Intel's new Tri-Gate transistor technology should give it the ammunition it needs to stave off a challenge by rival ARM Holdings in the PC business and enable Intel to make inroads into the lucrative tablet and smartphone markets, according to some analysts.
A week after Intel executives announced that its 3D transistor structure-which the company had been working on for almost a decade-was ready to go into production, industry analysts continue to assess the risks and benefits to the giant chip maker.
Company officials said they were spending millions to outfit their fabs to be able to make the Tri-Gate-based chips, which they said will boost the performance of the processors by 18 to 37 percent while consuming half the power of current offerings. The new 22-nanometer "Ivy Bridge" chips with the Tri-Gate technology are expected to begin getting to OEMs later this year, with products appearing in early 2012.
"A 50 percent reduction in power consumption is significant," Matthew Wilkins, principal analyst for compute platforms research at IHS iSuppli, said in a statement issues May 10. "The less power your electronic device consumes, the longer the battery will last, and the longer a user can be truly mobile."

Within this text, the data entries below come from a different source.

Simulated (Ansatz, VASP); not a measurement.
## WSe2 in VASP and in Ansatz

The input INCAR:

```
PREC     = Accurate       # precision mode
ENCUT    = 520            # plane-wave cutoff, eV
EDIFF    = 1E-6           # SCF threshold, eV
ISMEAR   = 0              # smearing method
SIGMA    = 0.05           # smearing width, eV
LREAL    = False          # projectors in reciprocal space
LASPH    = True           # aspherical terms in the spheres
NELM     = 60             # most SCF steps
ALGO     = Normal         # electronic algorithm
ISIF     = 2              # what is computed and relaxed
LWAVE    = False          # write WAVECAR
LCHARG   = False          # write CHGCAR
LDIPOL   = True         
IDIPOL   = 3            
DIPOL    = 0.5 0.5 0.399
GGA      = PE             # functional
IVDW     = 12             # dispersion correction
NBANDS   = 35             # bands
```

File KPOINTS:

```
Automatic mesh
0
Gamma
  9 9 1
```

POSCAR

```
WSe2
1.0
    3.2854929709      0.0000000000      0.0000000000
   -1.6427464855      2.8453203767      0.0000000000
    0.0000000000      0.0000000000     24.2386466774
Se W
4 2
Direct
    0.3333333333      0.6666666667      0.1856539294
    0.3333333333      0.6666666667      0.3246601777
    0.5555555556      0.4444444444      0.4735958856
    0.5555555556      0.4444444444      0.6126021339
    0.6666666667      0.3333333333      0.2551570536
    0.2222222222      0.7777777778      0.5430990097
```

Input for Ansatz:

It's that mobility that's increasingly important to Intel. The company is the dominant chip maker in the PC and server businesses, but it also has ambitions in the mobile device space, particularly in tablets and smartphones. In that market, most devices now run on ARM-designed chips built by the likes of Samsung, Texas Instruments and Qualcomm. To gain a foothold there, Intel will have to drive down the power consumption of its x86 processors, and then convince device makers to switch from the established ARM architecture.
At the same time, ARM's low-power chip designs are expected to make inroads into the laptop PC market, as OEMs look to improve the battery life of their systems. Market research firm Gartner is expecting ARM to capture 13 percent of the PC chip space by 2015. Intel currently owns more than 80 percent of the market, followed by Advanced Micro Devices.
"Chip performance in the markets where Intel actively competes is measured in two distinct areas: in high-voltage settings (conventional PCs, laptops and servers) and low-voltage settings (mobile handsets, smartphones, tablets and netbooks)," Charles King, principle analyst with Pund-IT Research, said in a May 11 report. "Intel dominates in high-voltage applications and devices, but has faced serious challenges in penetrating low-voltage markets, except for the success of its Atom processors in netbooks. According to the company, Tri-Gate transistors will provide the tools Intel requires to continue leading its traditional markets and make it far more competitive in low-voltage applications."
However, along with aiding Intel's mobile push, the Tri-Gate transistors-which feature conducting channels on three sides of what officials call a vertical "fin"-will give Intel the technology it needs to defend its PC chip dominance from ARM, which got a boost when Microsoft announced earlier this year that it its Windows products will support such SoC (system-on-a-chip) architectures.
"With its historical advantage in power consumption, ARM could stand to eat into the X86's core market in PCs, particularly in notebooks," IHS iSuppli analysts said in their research note. "However, Tri-Gate will make X86 a better matchup for ARM. In terms of power consumption, X86 will become more competitive with ARM in low-power devices such as notebooks, netbooks, tablets and smartphones."
ARM's threat began to crystallize last week, when speculation grew that Apple officials planned to migrate their MacBook laptops from Intel processors to ARM-designed chips within the next three years. A Website fueled the speculation with a report based on unnamed Apple sources.
However, a May 9 report on the technical Website Real World Technologies talked about the technical and business challenges that would go into making such a transition and argued that it wouldn't make sense for Apple to jump from Intel to ARM.
"While there are advantages for Apple to use ARM and precedents for such transitions, it is an exceptionally unlikely scenario," David Katner wrote.
Another important aspect of Intel's Tri-Gate technology is that switching to the new architecture will only add 2 percent to 3 percent of the production costs, Pund-IT's King wrote. In addition, going into production now with the Tri-Gate chips will give Intel a significant advantage over other vendors-in particular, IBM and Taiwan Semiconductor Manufacturing Corp.-which also is working on a 3D structure, according to Len Jelinek, director and chief analyst for semiconductor manufacturing at IHS iSuppli.
"The capability to go into high-volume production should give Intel a two- to three-year manufacturing advantage over its competitors," Jelinek said in the report.